The objective of the Weightless project is to study this issue and propose different ways of overcoming this problem.
After 8 years of evolution we have now the latest MRT scoring system. This allows lighter pilots to fly a shorter task and arrive in goal at the same time as the heavy pilots. The system is statistically tuned to compensate exactly for the advantage of weight.
The result is that pilots no longer need to fly with ballast, and lightweight pilots can also compete equally.
Some heavy weight pilots do not like this proposal! As many heavy weight pilots are now in key positions of management in the competition scene. So voting this proposal though may be difficult.
Background.
I have been flying competitions since 1985. Hang gliding at first then paragliding.
Thought my flying career I have consistently seen the advantage of weight, a little in Hang gliders and even more so in paragliders.
Weight gives you an advantage at speed stability and glide, great for “racing tasks”. Being light weight also has its advantages, mainly in weak tasks, where there is hardly enough lift to keep you in the air, I call these “survival tasks”. Tasks usually had a nice mixture of the two. Weak conditions as well as fast racing.
Over the years there have been several rules that have promoted racing and reduced the survival type tasks.
These rules are:
- Task validation (weak days invalid)
- Devaluing weak days (weak days low score)
- Dropped tasks (FTV)
- Easier tasks with high numbers in goal
- Certification regulations giving advantage to larger gliders
These rule changes have had the effect of increasing the advantage of flying heavy. So it is not only the aerodynamics that cause this but also the way the rules have been applied increasing the advantage of weight over the years.
When I won the World Championships I knew that as a 65Kg pilot this was one of the last competitions where a light pilot could win due to rule changes and the general direction in which competition is evolving.
As a result of this 8 years ago I started the Weightless project.
The idea was to investigate ways to remove the advantage of weight in competition, as well as discouraging the use of ballast.
Personally I had always refused to fly with significant ballast despite the pressure to do so.
Timeline.
2003 Article published in XC Mag called “Size Does Matter”
2018 1st Weightless Competition - Slovenia
Test of 3 Weight Classes
2019 2nd Weightless Competition - France
Handicap scoring system with 0.25% points advantage for every 1Kg
2019 Study on the effect of Weight on Paraglider performance.
2020 3rd Weightless Competition - Colombia
Introducing MRT style competition
2022 4th Weightless - Spain
Refining MRT scoring
2025 5th Weightless Competition - France
MRT with compensated task length and QR codes
2025 MRT accepted in gliding for many competitions (not Cat1).

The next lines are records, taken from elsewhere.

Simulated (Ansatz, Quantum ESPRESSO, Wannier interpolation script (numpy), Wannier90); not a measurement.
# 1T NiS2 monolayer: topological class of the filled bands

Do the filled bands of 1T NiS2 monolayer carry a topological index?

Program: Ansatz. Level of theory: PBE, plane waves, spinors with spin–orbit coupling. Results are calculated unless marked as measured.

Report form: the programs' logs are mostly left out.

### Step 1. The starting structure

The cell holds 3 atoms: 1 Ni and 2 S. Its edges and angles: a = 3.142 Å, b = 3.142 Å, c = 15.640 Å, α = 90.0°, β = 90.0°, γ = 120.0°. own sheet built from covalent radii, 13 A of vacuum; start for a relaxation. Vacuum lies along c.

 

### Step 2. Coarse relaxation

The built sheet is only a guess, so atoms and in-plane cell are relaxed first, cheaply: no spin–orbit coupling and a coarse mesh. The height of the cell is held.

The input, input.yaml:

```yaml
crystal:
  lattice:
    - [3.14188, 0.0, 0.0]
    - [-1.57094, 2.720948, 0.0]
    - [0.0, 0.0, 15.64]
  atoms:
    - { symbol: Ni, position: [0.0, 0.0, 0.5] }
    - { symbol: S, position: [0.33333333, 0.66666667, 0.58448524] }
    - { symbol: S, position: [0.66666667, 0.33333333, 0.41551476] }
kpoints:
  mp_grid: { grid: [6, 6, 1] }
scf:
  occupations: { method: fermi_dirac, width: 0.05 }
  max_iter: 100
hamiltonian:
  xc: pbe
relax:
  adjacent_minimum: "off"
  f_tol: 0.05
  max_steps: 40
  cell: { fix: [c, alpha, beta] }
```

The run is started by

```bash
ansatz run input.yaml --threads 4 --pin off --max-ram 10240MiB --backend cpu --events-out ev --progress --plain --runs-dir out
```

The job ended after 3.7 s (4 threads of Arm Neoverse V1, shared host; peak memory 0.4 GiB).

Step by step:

At the first weightless competition we had 3 weight classes. This is similar to having the Reynolds Class which has been proposed in other FAI competitions. Unfortunealty this had the opposite effect to what was intended. Pilots simply carried ballast to be at the top of their weight class. One very keen pilot even carried more ballast to get into the class above his one class carrying 30kg of ballast. The idea simply did not achieve the objective.
At the second weightless the classes were effectively 1Kg though a proposed handicap scoring system. This method helped but was not a perfect system to compensate for weight. The biggest issue being that light pilots could not lead, which removed much of the fun of the race.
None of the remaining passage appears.